Sunday, August 27, 2017

Now and then

Life was simpler then and safer too. When I was 4-5 years old which now seems like eons away.

I was discussing on kid safety with my best friend on her recent visit and topic came to that incident that is still etched in my mind.

I used to travel by a school bus to and from school. The bus subcontractor was a trio of three Nair brothers. The drivers and cleaners varied. Once in a while our drivers and cleaners changed along with the bus. This was one such day. My absent mindedness had started then. they had announced that the bus that ran on our route had changed. something that I had conveniently not heard and climbed our prior bus. I didn't realize that the kids are different . The bus was same and so was bus driver (a stout short mustached one ) and cleaner (a Mohammedan , in his late teens, thin, fair skinned and serious  cat eyes with the common name like Javed or Rafique). As they went through the new route, I started getting alarmed and till they dropped the last kid, I was lost, completely and almost in tears. "where will you get down beta.." the cleaner asked. Somehow I managed to tell them that this is not the route, but the earlier route the bus took. The driver wordlessly took me through the earlier route . When my stop came, I gleefully told them to stop and the cleaner held my hand and left me till our society gate. He smiled at me and left.  I came home happily, least knowing that my worried mother had gone to school to unsuccessfully find me.
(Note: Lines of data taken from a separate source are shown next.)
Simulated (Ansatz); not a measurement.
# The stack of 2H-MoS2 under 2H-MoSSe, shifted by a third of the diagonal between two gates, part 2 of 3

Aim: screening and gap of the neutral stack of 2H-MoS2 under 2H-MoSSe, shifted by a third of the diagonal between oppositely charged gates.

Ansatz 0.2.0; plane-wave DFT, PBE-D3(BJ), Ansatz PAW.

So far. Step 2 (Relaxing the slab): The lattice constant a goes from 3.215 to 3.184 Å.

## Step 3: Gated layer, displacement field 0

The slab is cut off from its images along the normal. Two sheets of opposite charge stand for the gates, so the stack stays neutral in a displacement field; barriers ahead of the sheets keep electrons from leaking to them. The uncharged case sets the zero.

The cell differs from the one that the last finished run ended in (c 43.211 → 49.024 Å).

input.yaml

Things became more complicated slowly and now the situations are so bad that except parents maybe no one can be trusted but can parents also be trusted?? (?) 

Definitely life was simpler then.

The hourglass

My best friend had come to stay with us after a lot of pleading from me. The duration which  at that time seemed nice and good, as the time neared an end felt just so small and passing away just so quickly. Just like an hourglass, the initial and middle time felt like passing nice and slowly and felt as if I had all the time of the world. Just as it neared the end and the sand started just pouring so soon, I realized so many things that we had not done and postponed because we had lots of time or so we thought. we still managed to squeeze in most of stuff including a weekday evening and not a sunday morning for her ultimate matar pattice or one afternoon she made rava besan laddoos or chiwda back to back.

And then the time for her to leave came, just a bit soon. she left a big hole in my life. There would no more be endless chatter and ddiscussions on anything and everything. There would never be "shall I make tea for you " questions. My lone multicolored mug standing mute, waiting for my twice a day  microwave green tea sessions. Her cup and saucepan for indian style milk tea esconced away from my soapy hands. The comedy shows that wesaw, laughed and commented would be mutely seen my me, my thoughts running near her in India.

Now my lone weekday marathon will start and my heart will wait eagerly wait for one more meeting with her.